This is a review of Stephen King’s Doctor Sleep I wrote in September 2013 for the EVENT section of the Mail on Sunday, which very kindly allowed me to reproduce it here.
DOCTOR SLEEP by STEPHEN KING
(Hodder & Stoughton £19.99)
Fifteen years ago, Stephen King started wondering what had happened to Danny Torrance, the kid from his 1977 novel The Shining. What kind of life would you lead after you’d been trapped in a haunted hotel with your father trying to kill you?
With Doctor Sleep, King at last fills us in on Danny’s post-Overlook life, and in the process reclaims the Torrance Family History from Stanley Kubrick’s 1980 film, which made several major changes to the story. Now we find out what happened, not just to Dan (as we must call him now) but to his mother Wendy and to the chef, Dick Hallorann, who shared a telepathic link with the boy.
There are cameos from a couple of the hotel ghosts, as well. But, unlike The Shining, and despite the ghosts, this is not a ghost story. It’s the story of a recovering alcoholic seeking redemption. In the early pages, Dan is a burnt-out drifter, using alcohol to blunt the edge of his sometimes painful psychic abilities. But then he settles in a small New Hampshire town, makes friends, starts working in a hospice (where he teams up with a cat to bring comfort to the dying) and attends AA meetings.
He also makes telepathic contact with Abra, a young girl in a nearby town whose psychic powers are even stronger than his own. He’s not the only one aware of her. Further south, roaming the highways in their RVs, is a band of golden agers called the True Knot. Behind the banal-looking façade, they are psychic vampires who stay youthful by feeding off paranormally gifted children. These evil nomads are in urgent need of regeneration, and Abra could be the answer to their prayers…
Once Dan makes contact with Abra, King’s interest in him seems to wane. Perhaps Dan should have been a supporting character in Abra’s story, rather than the other way round. She’s a generic cousin to Carrie, but her powers are sketched rather than examined, and her parents (unlike Carrie’s mother) are too good to be true.
The Shining was written when King was an alcoholic, and much of its power stems from its author’s very real fear, as a father, of harming his children. It also happens to be one of the scariest ghost stories of the 20th century, and a hard act to follow. The author is aware “nothing can live up to the memory of a good scare… especially if administered to one who is young and impressionable,” as he writes in his postscript.
But my being no longer young and impressionable doesn’t account for Doctor Sleep being quite so cosy and upbeat. There’s a peculiar lack of urgency, far too much uneventful driving, and at one point the action grinds to a halt while everyone catches up on their sleep.

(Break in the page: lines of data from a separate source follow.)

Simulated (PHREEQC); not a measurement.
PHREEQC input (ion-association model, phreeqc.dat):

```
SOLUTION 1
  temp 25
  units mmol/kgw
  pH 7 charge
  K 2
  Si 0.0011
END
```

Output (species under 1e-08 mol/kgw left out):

You never really fear for either Abra or Dan, who unlike his father doesn’t seem in serious danger of falling off the wagon. And from the outset, the bad guys feel like underdogs. Rose the Hat, their leader, is a an oddly ineffectual bogeywoman, with none of the mythic clout of The Stand‘s Randall Flagg, or Pennywise the Clown from It.
It’s a breezy enough page-turner. King is too skilled a storyteller for Doctor Sleep to be anything other than unputdownable, but in contrast to the more satisfying 11.22.63, there’s a sense he has cut corners, even chickened out. There is one upsetting fatality, but the King of 30 years ago would have been ruthless in putting his characters and readers through the mill.
Perhaps Stephen King has conquered his demons. Maybe he’s not frightened of anything any more. I like to think he still has a few genuine scares hidden up his sleeve. But if that’s the case, it’s a shame he didn’t produce them here.